You knew this was going to be hard on you financially when you started -- it's no excuse to give up. Talk to any home business owner and they'll tell you how much stress they're under. It's part of the way of life. Big companies are designed to take financial strain away from individual employees, since everything is decided by committee and it's the investors who are going to be losing out anyway. You don't have this luxury.

The only advice to give here is that you shouldn't take any more financial risk than you're comfortable with -- decide in advance just how much you're willing to lose before you throw in the towel. You should agree this point with your family before you start, though, and don't let them pressure you into giving in before you've reached it.

Keep Clear Records.

The absolute worst and most stressful thing is not to know exactly what your financial situation is from day to day. While you might think you don't want to know, things are never really as bad as they seem when you've got the numbers in front of you. It's when you leave it to your imagination that things really start to seem bad.

The simplest way to keep records for yourself is to use a simple accounting program, or even just a spreadsheet. Enter what you started with, and then record everything you spend and everything you earn. Remember: it's never that bad.

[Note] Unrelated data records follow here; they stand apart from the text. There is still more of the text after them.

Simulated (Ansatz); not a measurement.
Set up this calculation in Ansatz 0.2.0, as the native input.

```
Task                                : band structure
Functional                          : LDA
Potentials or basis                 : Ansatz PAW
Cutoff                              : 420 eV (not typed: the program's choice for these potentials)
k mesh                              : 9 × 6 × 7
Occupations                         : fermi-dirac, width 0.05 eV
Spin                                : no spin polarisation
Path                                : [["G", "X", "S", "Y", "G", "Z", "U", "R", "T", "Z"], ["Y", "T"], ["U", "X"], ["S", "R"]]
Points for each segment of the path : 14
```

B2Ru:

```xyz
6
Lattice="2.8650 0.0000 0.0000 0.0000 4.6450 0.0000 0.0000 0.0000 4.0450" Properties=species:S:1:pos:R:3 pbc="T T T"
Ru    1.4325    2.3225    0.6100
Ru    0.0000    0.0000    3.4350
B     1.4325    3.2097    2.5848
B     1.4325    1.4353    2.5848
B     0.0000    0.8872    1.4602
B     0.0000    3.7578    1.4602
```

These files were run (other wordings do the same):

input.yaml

Don't Start Taking Sick Days.

It can be all too easy to take 'sick days' when the only person you answer to is yourself -- when you feel stressed, the natural reaction is to hide away and ignore whatever it is that's making you stressed. You'll only make your financial situation worse if you do this, so it's important that you only stop working when there's something actually wrong with you, not just when you feel low.

What's the Worst That Can Happen?

Think of it this way: what's the absolute worst case scenario, the thing that you're most afraid of financially? There are very few situations that couldn't be solved by selling a few of the things that have accumulated in your house over the years (you probably don't even use them), or by selling your car and getting a smaller one. Do you really need all those things you subscribe to monthly? Newspapers, cable TV, and the rest could all go in an emergency, right?

Basically, when you run a home business, you might have to make a few short-term sacrifices to get yourself out of trouble. I guarantee you, though, that you will find it very difficult indeed to completely crash and burn.